Amir Vahedi once said about poker: "In order to live, you have to be willing to die." I can think of no quote more appropriate than this to describe the mindset you should have at the tables when you get shortstacked and your play becomes limited to strictly all-in or fold decisions. To be precise, you should be strictly shoving any hand you want to play once you reach 10 big blinds (10xbb) or less without antes in these tournaments. That said, there will be situations at slightly deeper stack sizes (11-15xbb) where you can choose to open-raise or shove depending on the particulars of the situation. Many grinders use programs like SnG Wizard and SnG Power Tools to help them find appropriate shoving ranges based on their hole cards, position, effective stack sizes, type of players acting behind, and total number of players remaining at the table in relevance to the prize pool distribution. These programs use these variables in conjunction with ICM calculations to give you appropriate shoving ranges. While I absolutely recommend the use of these programs to improve your game, you may come to realize that they alone are insufficient as they do not take into account if the blinds are about to go through you again, how soon the blinds will rise, nor do they consider the advantage in occasionally passing up slightly +cEV plays in favor of better future situations. For these reasons, ICM programs will nearly always have you shoving slightly tighter than you should, thus depriving you of some additional equity.

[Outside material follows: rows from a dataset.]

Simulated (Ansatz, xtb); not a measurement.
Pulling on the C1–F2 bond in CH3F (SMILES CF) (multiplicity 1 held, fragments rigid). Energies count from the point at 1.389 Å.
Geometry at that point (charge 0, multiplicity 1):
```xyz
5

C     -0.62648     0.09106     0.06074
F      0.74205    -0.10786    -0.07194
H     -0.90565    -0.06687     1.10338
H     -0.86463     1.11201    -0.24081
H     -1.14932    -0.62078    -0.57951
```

Now that we've discussed this subjectively, let's address some real situations so that I can better illustrate some of these concepts. Most of these tournaments begin with 9 or 10 players and often reach the shoving stage after the first 3 or 4 blind levels. At this point in the tournament, there are often 6 or 7 players remaining, so let's begin by looking at a pretty typical situation you might find yourself in. Let's say you're under the gun (UTG) with 6 players left to act in a typical SnG with a 50/30/20 prize distribution. For simplicity, let's assume that it's the 75/150 blind level, you have 1500 chips, and that the effective stacks are 10xbb deep. That is to say, no one has fewer than 10xbb. Now if we plug this situation into SnG Power Tools with reasonable villain calling ranges, we find that we can shove the following hands: 55+, ATs+, AJ+, KJs+, QJs. This seems like a pretty reasonable shoving range for effective stacks of 10xbb into 6 people in these SnGs, but we can actually do a little better than this. As I mentioned earlier, there are several factors not taken into consideration by ICM programs. Most notably, we should consider the effect of the blinds hitting us on the next hand on our equity in the tournament. Without the presence of antes, most professional players begin taking a slightly negative or breakeven edge on their UTG shoves with 10xbb, and an increasingly negative edge with shallower stacks since your fold equity and your share of the prize pool diminish more dramatically as the blinds become a greater proportion of your stack size. I generally find that a negative edge of about -0.05% is acceptable in this situation. Using this important adjustment, we find that we can actually shove somewhat looser than we had previously thought: 33+, A9s+, A5s, AT+, K9s+, KQ, QTs+, JTs, T9s. While this may not seem like a notable difference, we are actually getting it in about 5% more often, which really adds up over thousands of tournaments.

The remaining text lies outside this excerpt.